Adding to what the sibling comment say, be careful about buying into RabbitMQ's ...

shoo · on May 21, 2020

> lost entire queues because a small network blip caused RabbitMQ to think there was a network partition, and when the other nodes became visible, RabbitMQ has no reliable way to restore its state to what it was

I can offer a similar anecdote: we started seeing rabbitmq reporting alleged cluster partitions in production after enabling TLS between rabbitmq nodes, where manual recovery was needed each time.

After a bit of investigation we noticed that cluster partition seemed to correlate with sending an unusually large message (think something dumb like 30 megs) through rabbitmq when TLS between rabbitmq nodes was enabled. What I believe was happening was Rabbitmq was so busy encrypting/decrypting large message that it delayed sending or receiving heartbeat & then the cluster falsely assumed there has been a network partition.

Mitigated that issue by rewriting system to not send 30 meg messages- there was only one message producer that sent messages anywhere near that large, and after a bit of thought realised it was not necessary to send any message at all in that case (sending large message was to hack around some other old system performance problem that had gotten fixed properly a year back, but the hack that generated a huge message was still in place)

ramchip · on May 21, 2020

Erlang/OTP-22 (released last year) introduced TLS distribution optimizations and message fragmentation which sound very related to the problem you saw:

http://blog.erlang.org/OTP-22-Highlights/

The fragmentation in particular addresses the problem where a large message would block all other messages, including heartbeats, and cause nodes to look “down” when they’re not.

shoo · on May 21, 2020

fantastic. thank you for sharing that -- my anecdote about this problem is slightly dated -- it would have been late 2017 early 2018 we were seeing the issue, which indeed predates OTP 22 release.

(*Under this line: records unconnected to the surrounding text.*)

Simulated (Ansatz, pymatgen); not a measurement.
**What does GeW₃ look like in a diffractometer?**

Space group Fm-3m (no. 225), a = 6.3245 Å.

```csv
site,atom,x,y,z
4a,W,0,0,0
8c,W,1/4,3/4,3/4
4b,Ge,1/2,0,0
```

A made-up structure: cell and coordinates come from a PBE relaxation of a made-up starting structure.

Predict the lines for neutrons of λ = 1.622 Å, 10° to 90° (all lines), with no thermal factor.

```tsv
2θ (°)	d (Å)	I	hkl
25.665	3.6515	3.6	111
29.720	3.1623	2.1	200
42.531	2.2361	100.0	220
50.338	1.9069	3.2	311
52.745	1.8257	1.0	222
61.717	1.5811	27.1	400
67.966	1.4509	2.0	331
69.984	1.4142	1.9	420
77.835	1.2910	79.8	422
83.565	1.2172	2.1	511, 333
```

airfreak · on May 21, 2020

The old network partition problems people remember about RabbitMQ are solved by quorum queues.

atombender · on May 21, 2020

Yes, but quorum queues don't have many of the features of classic mirrored queues.

fernandotakai · on May 21, 2020

it used to be really bad, that's super true.

nowadays? it's actually quite simple to setup and works pretty well (source: i know two different companies that setup clustering recently and both had good experiences with no downtime).